I drank, often heavily, for about 25 years or so. I had my last drink in 2016.
Officially I have not quit. If I want a drink I'll have one but the idea disgusts me and I found that was the case well before I had my last beverage. So unofficially I'm done with it. I hated what it did to my ability to make intelligent choices. I hated how it affected my judgement and my relationships and health and bank account.
I hated how it clouded my mind to the point that I thought people who I was drinking with were allies or friends and I didn't realize that we were fellow addicts using one another to justify choices that we all knew, individually, were bad for us and those around us.
I really enjoyed some aspects of it. Brewing my own beer, for example, was something I love and I respect the art and science it involves still today.

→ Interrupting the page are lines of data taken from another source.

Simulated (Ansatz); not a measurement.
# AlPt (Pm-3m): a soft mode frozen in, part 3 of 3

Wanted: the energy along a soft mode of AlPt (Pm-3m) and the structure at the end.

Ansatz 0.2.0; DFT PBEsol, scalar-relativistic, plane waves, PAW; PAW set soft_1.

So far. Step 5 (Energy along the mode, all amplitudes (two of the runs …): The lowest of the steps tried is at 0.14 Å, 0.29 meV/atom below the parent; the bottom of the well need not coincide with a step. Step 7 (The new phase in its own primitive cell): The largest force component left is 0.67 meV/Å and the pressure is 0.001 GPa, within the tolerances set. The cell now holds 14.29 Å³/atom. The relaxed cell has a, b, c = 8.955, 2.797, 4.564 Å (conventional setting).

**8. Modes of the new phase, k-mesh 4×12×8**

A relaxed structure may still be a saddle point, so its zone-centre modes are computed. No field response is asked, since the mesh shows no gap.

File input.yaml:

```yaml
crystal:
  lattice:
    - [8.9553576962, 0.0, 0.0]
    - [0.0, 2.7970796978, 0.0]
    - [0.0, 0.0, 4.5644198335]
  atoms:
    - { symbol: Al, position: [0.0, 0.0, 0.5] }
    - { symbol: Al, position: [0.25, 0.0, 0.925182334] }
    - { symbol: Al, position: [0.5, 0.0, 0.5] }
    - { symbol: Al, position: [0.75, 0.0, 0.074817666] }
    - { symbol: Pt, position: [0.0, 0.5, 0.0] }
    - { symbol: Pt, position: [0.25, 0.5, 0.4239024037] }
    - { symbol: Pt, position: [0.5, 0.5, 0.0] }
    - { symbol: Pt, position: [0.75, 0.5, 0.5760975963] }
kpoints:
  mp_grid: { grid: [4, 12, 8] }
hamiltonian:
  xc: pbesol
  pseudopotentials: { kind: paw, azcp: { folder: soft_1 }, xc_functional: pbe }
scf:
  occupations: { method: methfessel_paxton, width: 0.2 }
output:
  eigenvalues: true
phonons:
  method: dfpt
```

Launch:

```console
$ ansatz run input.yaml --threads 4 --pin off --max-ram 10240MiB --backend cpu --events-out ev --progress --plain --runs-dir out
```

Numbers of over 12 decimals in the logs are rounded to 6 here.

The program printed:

I was doing temp work in Idaho a few years back and was assigned to a distillery and I found that after a couple of shifts that I just wasn't comfortable working for them. It felt like I was in a meth lab working on making something that exploits human weakness. The distillery kept calling me and trying to hire me permanently. I declined. The people who worked there all seemed pretty nice though, I like that. They were like a family.
Many of the people I know and even some I live with drink. We often have alcohol in the house but I remember that life and I also remember that I can't remember all of it because of blackouts I had. Too often I needed to ask people who were with me what I did. Nothing bad happened but I was very uncomfortable with not having memories of what I was doing when I drank.
Drinking took away the best parts of me from my loved ones during the most important times in our relationships. It messed up my being a father and it harmed every single relationship I ever had. I could not be there for anyone because I was there for the alcohol and though I thought it was there for me, it wasn't. I was a slave who thought that the very thing that was enslaving me was liberating me. It did tremendous damage to my ability to understand myself, those around me and what was actually important. I missed or failed to appreciate a lot of my adult life and am deeply ashamed of that on a personal level.
I started thinking about my drinking and realized I had a choice. I could keep going down the same path and let it continue to corrupt my heart and mind and body until I died or I could stop choosing to drink. I started drinking less to avoid the shakes and then got to the point that I stopped getting them altogether. I haven't bought or had a drink since.
I used to attend meetings and listen, before I quit.
I knew people who went pretty often as well and they would tell themselves and others that to quit drinking everyone needs supernatural help. None of these people I went to meetings with actually stopped drinking. Some of them, now, have already drank themselves to death and are no longer with us. All of them tried to stop and made it for days, or weeks, or months sometimes, before they made the choice to drink again. Often out of this idea that they will be triggered into drinking, that they should expect it to happen and that it was all part of the process of recovery. I have yet to see this approach have good success rate in the people I know, though I understand that for many people this is the only approach they know to try to deal with their addiction. I wish them luck.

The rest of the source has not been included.